Welcome to the Gigantics Documentation

What is Gigantics

Gigantics brings data risk analysis, anonymization, and synthetic data generation together in one local-first platform. It continuously profiles your databases to surface personally identifiable information (PII), assesses field-level risk, and enriches metadata with an AI-powered labeling engine so that you can mask, anonymize, or synthesize data with confidence.

With Gigantics, you can:

✅ Analyze database schemas and compare them against previous revisions
✅ Identify PII automatically and review the risk level of each field
✅ Generate anonymized and fully synthetic datasets for safe testing
✅ Produce audit-ready security reports on demand
✅ Govern, share, and download curated datasets
✅ Move data between environments without exposing sensitive records
✅ Control access through granular roles and permissions

Data Operations: Load, Dump, Pump

Gigantics streamlines three verbs that define secure data movement. Each verb is backed by built-in anonymization pipelines and metadata awareness so that sensitive values are always handled safely.

Discovery

Bring metadata in from your taps (sources). Gigantics inspects structure, tags PII with labels, and stores it all in the Model.

Dump

Bring data in from your taps (sources) while anonymizing or synthesizing new data. Gigantics uses labels to modify sensitive information and stores a governed copy inside datasets in the Model.

Load

Move curated data out from the Model to Sinks (targets) with masking, anonymization, or synthesis applied in-flight (if the datasets are not already anonymized, or new data is being generated) so only compliant payloads ever leave the platform.

Pump

Continuously refresh downstream environments with synthetic or anonymized snapshots. Pumps orchestrate recurring extractions, transformations, and deliveries without re-exposing raw production records through automated pump jobs. You can overwrite or just update new data.

Taps and Sinks

Taps represent the databases, warehouses, or APIs you pull from; sinks are the destinations where Gigantics delivers protected data. Every tap and sink inherits your data rules so anonymization and synthesis happen consistently across the entire flow.

Security & Collaboration

In sensitive data environments, proper access control and organizational structure are critical for maintaining data security while enabling team productivity. Gigantics provides a flexible, self-service security framework through its hierarchical organization system.

Each user has their own space that we call Organizations, which serves as the top-level container for all your data processing work. Within each Organization, you can create multiple Projects to isolate different workstreams, databases, or team responsibilities. This separation ensures that sensitive data access is properly compartmentalized and that teams can work independently without interfering with each other's workflows.

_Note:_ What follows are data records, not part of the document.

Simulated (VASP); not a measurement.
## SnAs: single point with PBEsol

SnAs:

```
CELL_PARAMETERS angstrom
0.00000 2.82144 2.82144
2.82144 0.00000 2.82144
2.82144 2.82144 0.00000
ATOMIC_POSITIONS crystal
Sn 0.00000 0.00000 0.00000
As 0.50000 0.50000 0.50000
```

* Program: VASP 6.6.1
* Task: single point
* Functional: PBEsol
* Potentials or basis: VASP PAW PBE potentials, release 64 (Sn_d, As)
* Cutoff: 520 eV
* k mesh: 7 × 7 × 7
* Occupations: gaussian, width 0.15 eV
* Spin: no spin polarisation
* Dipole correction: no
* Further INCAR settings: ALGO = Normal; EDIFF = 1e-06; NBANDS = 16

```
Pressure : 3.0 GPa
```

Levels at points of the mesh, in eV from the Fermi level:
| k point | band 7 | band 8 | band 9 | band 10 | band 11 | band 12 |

Projects function as individual workspaces where users can:

Create and manage data models
Configure database connections (taps and sinks)
Define anonymization and synthesis rules
Invite team members with appropriate permission levels
Share datasets and collaborate securely

The security model is designed to be self-service, allowing teams to create their own organizations and projects without requiring administrative intervention. This flexibility enables rapid experimentation and development while maintaining security boundaries through granular role-based access controls. Users can be assigned different permission levels within each project, ensuring that only authorized personnel can access or modify sensitive datasets.

This hierarchical approach to security enables organizations to implement a "zero-trust" data handling model where:

Access to sensitive data is controlled at the organization level
Teams can work independently within their projects
Data governance policies are consistently applied across all workspaces
Compliance requirements can be met through proper access logging and controls

Fast, Gigantic

Gigantics is engineered for high-performance data processing, leveraging cutting-edge technologies to handle large-scale datasets with remarkable speed and efficiency. Our platform processes data flows in parallel using three core optimization strategies:

Local Managed AI Rules

All AI processing happens locally on your infrastructure, eliminating network latency and data transfer bottlenecks. This approach not only ensures maximum security and compliance but also delivers faster processing times since data doesn't need to travel across networks for analysis.

Fast JavaScript Functions

Custom data transformations and anonymization operations are executed through highly optimized JavaScript functions. These lightweight functions provide rapid processing speeds while maintaining the flexibility to implement complex data manipulation logic tailored to your specific requirements.

Node Streams Architecture

Gigantics employs Node.js streams to process data incrementally rather than loading entire datasets into memory. This streaming approach enables efficient memory usage and allows data to flow through processing pipelines without waiting for complete dataset loads, significantly reducing processing times for large databases.

These technologies work in concert to deliver parallel processing capabilities that scale with your data volume. Whether you're anonymizing a small database or synthesizing massive datasets, Gigantics maintains consistent performance through intelligent resource management and concurrent processing streams.